He was a longtime private pilot and a director of the National Rifle Association.
“He had a raucous laugh, an even greater sense of humor, and, even greater than that, a spirit of adventure and a disdain for (B.S),” David Bond, a journalist and former Spokesman-Review columnist, wrote in a farewell tribute. “He had a pilot’s heart and a disdain for common thinking.”
In 1968, Bond was recruited to run against Democrat Tom Foley, who was finishing his second term as Eastern Washington’s congressman. It was a close race, and a contentious one, David Bond recalled, but afterward Foley nominated one of Dick’s other sons, Marc, to the Air Force Academy. Six years later, he won a state House of Representatives seat in Spokane’s 6th Legislative District, which at the time consisted primarily of the South Hill and was among the state’s most reliably Republican.
In Olympia, Bond quickly established a reputation as a strong fiscal conservative, which in 1982 led to a well-publicized clash with Republican Gov. John Spellman, who was struggling to balance the state budget in the midst of a recession. Republicans had captured the Legislature and the governor’s mansion in 1980 on a no-new-taxes platform, and the House GOP proposed a budget with deep cuts to programs. Spellman said that would decimate public schools and universities.

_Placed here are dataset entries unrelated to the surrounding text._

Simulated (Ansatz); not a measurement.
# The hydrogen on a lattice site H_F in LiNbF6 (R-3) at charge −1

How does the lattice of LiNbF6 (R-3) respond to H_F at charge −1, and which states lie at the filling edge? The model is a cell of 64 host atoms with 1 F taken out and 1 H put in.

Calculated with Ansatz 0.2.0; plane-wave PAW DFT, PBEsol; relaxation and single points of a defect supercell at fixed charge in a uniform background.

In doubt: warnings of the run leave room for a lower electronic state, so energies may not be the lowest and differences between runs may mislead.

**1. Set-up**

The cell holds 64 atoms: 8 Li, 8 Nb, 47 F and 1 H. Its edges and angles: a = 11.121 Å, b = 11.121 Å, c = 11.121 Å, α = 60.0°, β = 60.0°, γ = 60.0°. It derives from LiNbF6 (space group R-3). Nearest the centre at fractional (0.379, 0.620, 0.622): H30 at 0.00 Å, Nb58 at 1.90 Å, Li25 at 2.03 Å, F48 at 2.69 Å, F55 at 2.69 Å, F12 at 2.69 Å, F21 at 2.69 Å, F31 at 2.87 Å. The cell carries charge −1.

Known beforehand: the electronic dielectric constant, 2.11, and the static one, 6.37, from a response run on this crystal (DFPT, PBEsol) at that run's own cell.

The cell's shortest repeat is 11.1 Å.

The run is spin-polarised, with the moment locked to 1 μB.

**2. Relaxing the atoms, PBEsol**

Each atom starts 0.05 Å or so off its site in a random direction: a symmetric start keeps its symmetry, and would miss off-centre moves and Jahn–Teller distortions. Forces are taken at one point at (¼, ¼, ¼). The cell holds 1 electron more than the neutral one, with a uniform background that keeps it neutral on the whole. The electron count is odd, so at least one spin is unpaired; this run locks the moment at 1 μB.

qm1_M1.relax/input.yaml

The budget was so bad, Spellman said at a press conference to call for a special session, that it seemed like something a group of troglodytes had drafted. Bond had drafted a letter signed by two dozen Republicans calling for the all-cuts budget, and when reporters asked him about the governor’s characterization, he responded: “I didn’t know he knew big words like that.” He became the head troglodyte, was widely quoted and even featured in editorial cartoons.